Over the years, engineers at Eaton have been refining their automated mechanical transmissions (AMTs). In that time, I’ve driven and judged them from a driver’s perspective, and praised and criticized them in my writings. This goes back to about 1990, when the company field-tested its CEEMAT hydraulically controlled gearbox that didn’t quite work out. It took electronic controls—microcomputers, really—to bring the potential for preciseness and smoothness to the concept.
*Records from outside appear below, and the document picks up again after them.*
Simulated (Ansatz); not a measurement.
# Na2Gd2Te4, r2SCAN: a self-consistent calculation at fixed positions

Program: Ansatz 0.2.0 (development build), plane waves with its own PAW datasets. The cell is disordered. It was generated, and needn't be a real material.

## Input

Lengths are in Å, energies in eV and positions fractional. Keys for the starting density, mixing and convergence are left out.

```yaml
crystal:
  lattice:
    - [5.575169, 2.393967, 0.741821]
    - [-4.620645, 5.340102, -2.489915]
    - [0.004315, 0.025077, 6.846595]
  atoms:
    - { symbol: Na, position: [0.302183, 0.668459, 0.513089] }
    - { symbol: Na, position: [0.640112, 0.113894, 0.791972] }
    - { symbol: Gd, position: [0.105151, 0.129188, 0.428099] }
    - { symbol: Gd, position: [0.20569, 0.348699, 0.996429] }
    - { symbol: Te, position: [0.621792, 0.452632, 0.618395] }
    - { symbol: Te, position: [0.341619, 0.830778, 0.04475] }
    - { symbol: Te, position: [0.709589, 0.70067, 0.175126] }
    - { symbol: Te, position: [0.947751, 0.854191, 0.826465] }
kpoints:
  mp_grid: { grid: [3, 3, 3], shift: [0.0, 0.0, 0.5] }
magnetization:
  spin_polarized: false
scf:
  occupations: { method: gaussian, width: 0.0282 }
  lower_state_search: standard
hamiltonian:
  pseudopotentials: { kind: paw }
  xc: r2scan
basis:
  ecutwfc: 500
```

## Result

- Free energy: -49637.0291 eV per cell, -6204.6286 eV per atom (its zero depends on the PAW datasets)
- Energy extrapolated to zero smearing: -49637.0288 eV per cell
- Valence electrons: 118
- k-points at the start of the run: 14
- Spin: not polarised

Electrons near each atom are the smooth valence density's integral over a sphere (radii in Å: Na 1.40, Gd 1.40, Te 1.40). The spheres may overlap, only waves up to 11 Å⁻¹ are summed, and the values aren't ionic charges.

The potential was there but the execution lacked the finesse shown in competitor products that appeared along the way. To be sure, clutch engagement was smooth and gear changing usually was correct, if not always as exact as it should’ve been. But my main gripe was that Eaton AMTs let engines rev out almost to their redlines, which violated the principle of progressive shifting taught to me by wise old hands many years ago. Engineers have corrected that, as we’ll see in this jaunt on and off the track at Eaton’s proving grounds near Marshall, Mich.
First, what’s progressive shifting? It’s upshifting at low rpm at low road speeds, then revving the engine higher as speed increases. This makes sense because torque, not horsepower, is enough to propel the truck as it’s moving slowly. Speed requires horsepower, so higher revs, where horsepower is made, are OK at higher road speeds. That’s the theory I learned back in 1975, when I first learned to drive 10- and 13-speed manual transmissions.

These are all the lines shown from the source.